Adam Phillips passed away Wednesday 19th June.

Adam Phillips


It is with great sadness that I share the news that Adam Phillips, Real Tennis Professional and friend has passed away. His career as a Professional and player spanned over four decades at clubs including Cambridge, Canford, Hatfield and Lord's. A huge character who will be sorely missed. Thoughts at this time are with his family and loved ones.

Chris Bray

Adam Phillips loved to be a Real Tennis professional and enjoyed doing his job well.

He was not a champion player, but a good one – I suppose he flirted with a plus handicap at his best. His style of play reflected his personality, as it could best be described as ‘enthusiastic’. He ran around *a lot*, like the Duracell bunny when young, and sweated copiously. His style involved a lot of boasted shots, on both the backhand and forehand sides.

We occasionally played doubles together. One year (2003), admittedly somewhat fortuitously, Adam and I reached the British Open doubles final. Adam was very excited to achieve this. He was realistic enough to recognise that this occasion might be his only experience of a big final and resolved to get the most out of the evening that he could. Harshly, he even barred Krysha, then his girlfriend and subsequently his wife, from coming to watch for fear of distraction. We did not win, of course, but nor did we disgrace ourselves – winning a set against Rob Fahey and Ruaraidh Gunn.

He excelled, however, at other aspects of being a Tennis professional. Two short anecdotes illustrate this.

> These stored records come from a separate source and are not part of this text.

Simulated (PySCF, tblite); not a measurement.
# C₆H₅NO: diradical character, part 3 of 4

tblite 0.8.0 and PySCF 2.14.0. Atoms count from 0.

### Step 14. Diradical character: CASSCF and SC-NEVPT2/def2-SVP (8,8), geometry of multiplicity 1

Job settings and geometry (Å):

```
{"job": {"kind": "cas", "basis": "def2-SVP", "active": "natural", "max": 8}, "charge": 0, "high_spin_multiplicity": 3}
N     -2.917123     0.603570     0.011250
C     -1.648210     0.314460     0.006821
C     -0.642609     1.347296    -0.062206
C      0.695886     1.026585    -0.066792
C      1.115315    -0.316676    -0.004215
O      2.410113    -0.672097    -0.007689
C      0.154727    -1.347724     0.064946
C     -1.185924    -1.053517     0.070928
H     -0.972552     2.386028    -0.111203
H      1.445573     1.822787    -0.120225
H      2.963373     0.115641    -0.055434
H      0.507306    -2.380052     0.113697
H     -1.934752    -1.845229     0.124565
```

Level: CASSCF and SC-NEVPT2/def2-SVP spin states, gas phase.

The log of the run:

First, one year we were all at an overseas Open, at a venue perhaps I had better not identify. The home club pros were a pretty hopeless bunch and their slackness extended to a very casual approach to marking the tournament matches. In contradistinction, when it came to Adam’s turn to mark, I think, the singles semi-final, he turned up looking spick and span in proper tennis whites, plus racquet, and produced a display of brisk efficiency. I urged the tournament organiser / club chairman type to haul his dopes out of the pro room so that they could watch and learn how a professional properly conducted himself.

Secondly, in 2004, a young Melbourne friend of mine came to stay with me in London for a month or so. She was an avid Tennis player and wanted to play many of the UK courts. I arranged for her to do so, often as a lesson with the club professional. She reported back that by far the most engaged and engaging lesson she received was from Adam at Lord’s.

When David Cull retired after 45 years as the MCC’s head pro, I encouraged Adam to apply for the vacancy and lobbied the club to appoint him. Happily, this paid off and he got the job. He was the ideal man for the role: conscious of the history of the game and of the MCC yet also able to provide 21st century style service.

My grief and sadness that Adam has died is accentuated and aggravated by the knowledge that his life was recently on the up. He was keen to get back into the game and had applied for the Moreton Morrell job. He last messaged me on 13 June, tragically less than a week before he died, part of which message read: ‘9 weeks this weekend and hitting the gym every day. So, feeling amazing, well not quite but it’s getting better’.

Despite the difficulties of the final years of his life, I shall remember Adam entirely positively. There are few people in ones life one would unhesitatingly trust 100% or would want in the trenches beside you, so to speak, but Adam was one of them.